Solid State Thyratron using SCR's?

Thread Starter

onereddog

Joined Jan 12, 2010
2
Hi all,

New member, first post so here goes!:eek:

Im looking for some tips & hints to replace an old hydrogen thyratron with a solid state device using thyristors. The application is a small radar, PRF about 800Hz & pulse width 1uS. I intend to run a bank of say 4 SCR’s in series to switch a 3kV charge voltage to a pulse package. 2 x 1:1:1 gate pulse transformers for the triggering.

Has anyone seen this done before?

Pitfalls? Do's & dont's?


Cheers..
 

SgtWookie

Joined Jul 17, 2007
22,230
Interesting; I'd never heard of a hydrogen thyratron before and had to look it up! I thought magnetrons and klystrons were "old school"; that goes back a good bit further. TWT's took the place of maggies and KPA's for airborne stuff a good while ago.

Since you're working on that sort of thing, I'll assume that you have a good bit more than a passing acquaintance with electronics. Unfortunately, this site is primarily geared towards complete "n00bs", and the type of equipment you're working on involves very lethal power levels. We don't want our n00bs to get the idea that it's OK to experiment with this sort of thing casually; as a high-power radar can kill you even at a distance.

But just for argument's sake; once you switch on an SCR or TRIAC, it won't turn off until the current flow nears zero. This would give a very long and decaying output pulse.

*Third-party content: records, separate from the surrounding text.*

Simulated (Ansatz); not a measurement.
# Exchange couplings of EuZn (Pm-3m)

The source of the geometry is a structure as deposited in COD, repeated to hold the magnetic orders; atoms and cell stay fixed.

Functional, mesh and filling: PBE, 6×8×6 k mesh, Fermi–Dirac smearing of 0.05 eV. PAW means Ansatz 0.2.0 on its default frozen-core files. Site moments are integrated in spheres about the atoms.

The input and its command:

You're going to need more like an RF transistor or high-frequency IGBT (I don't even know if they make the latter for high frequency stuff yet).
 

beenthere

Joined Apr 20, 2004
15,819
Scr's have a sensitivity to ΔV/ΔT. If the voltage rises too fast, the device becomes a dead short, and eats the gate drive circuitry.

You're either stuck with finding a source for thyratrons or discovering some work-around. They still make radars, so there must be something. And the next person posting may have the answer...
 

BillB3857

Joined Feb 28, 2009
2,570
But just for argument's sake; once you switch on an SCR or TRIAC, it won't turn off until the current flow nears zero. This would give a very long and decaying output pulse.
Thyratrons do the same thing,Sgt. Once triggered, they keep conducting through the ionized gas until current is reduced below holding levels. Usually, this is the result of the PFN (Pulse Forming Network) which actually shapes the high voltage pulse to the magnetron. The PFN consisted of a network of inductors and capacitors. Charged from a high voltage source, it releases all the stored energy as a shaped pulse through the thyratron to the maggie. Various networks were used in order to provide an appropriate pulse width, depending upon the mission of the radar. Search radar had fairly wide pulse width to translate into more power. Narrower pulse widths were used for things such as fire control (no, not putting out a fire but aiming armament). Tug boats also use a very high PRF (Pulse Repetition Frequency) along with a very short pulse with in order to allow close range detail to be observed.

Thyratrons were also used industrially in things such as welders and variable speed controls, just as SCR's are today.
 

SgtWookie

Joined Jul 17, 2007
22,230
BillB3857,

I'm familiar with fire control radar; I was MOS 6657. Our F-4J and F-4S Phantom II's had 1,525W main KPAs and 900W CW illuminator KPAs, and I frankly forgot about the tubes in the LRU-2A3 until a few minutes ago. Transmitter had 10.5KV and 17KV sections. The fire control radar had Short Pulse (0.65uS pulse) "Chirp", and PD modes. They may have touched on thyratrons in school, but that was many moons ago. KPA's were obsolete even by the time they were new to me in the early 70's. The AWG-9 in the F-14's had 10KW TWT's in them.
 

BillB3857

Joined Feb 28, 2009
2,570
Early '70s:eek:. My experience was with APS-20 and APS-45 as well as the navigation and communications gear, antenna stabilization, ECM, IFF, etc on my avitar.. Got out in Nov of '64. Went to work for McDonnell in the Numerical Control arena (now known as CNC)
 

SgtWookie

Joined Jul 17, 2007
22,230
I worked on the AN/AWG-10 and -10A's, which included the AN/APG-59 radar (Westinghouse design). It was developed before IC's, so Westinghouse made their own IC's out of discrete components, and cast them in epoxy. :eek: The IMA guys had to have an incredible assortment of these modules sitting around to fix stuff. By the time I was in, our airplanes had the stuffings beat out of 'em from thousands of hours of flight time; keeping 'em up was a major ordeal. We had some built-in test functions, but they were pretty rudimentary. The newer systems are a piece of cake to maintain by comparison.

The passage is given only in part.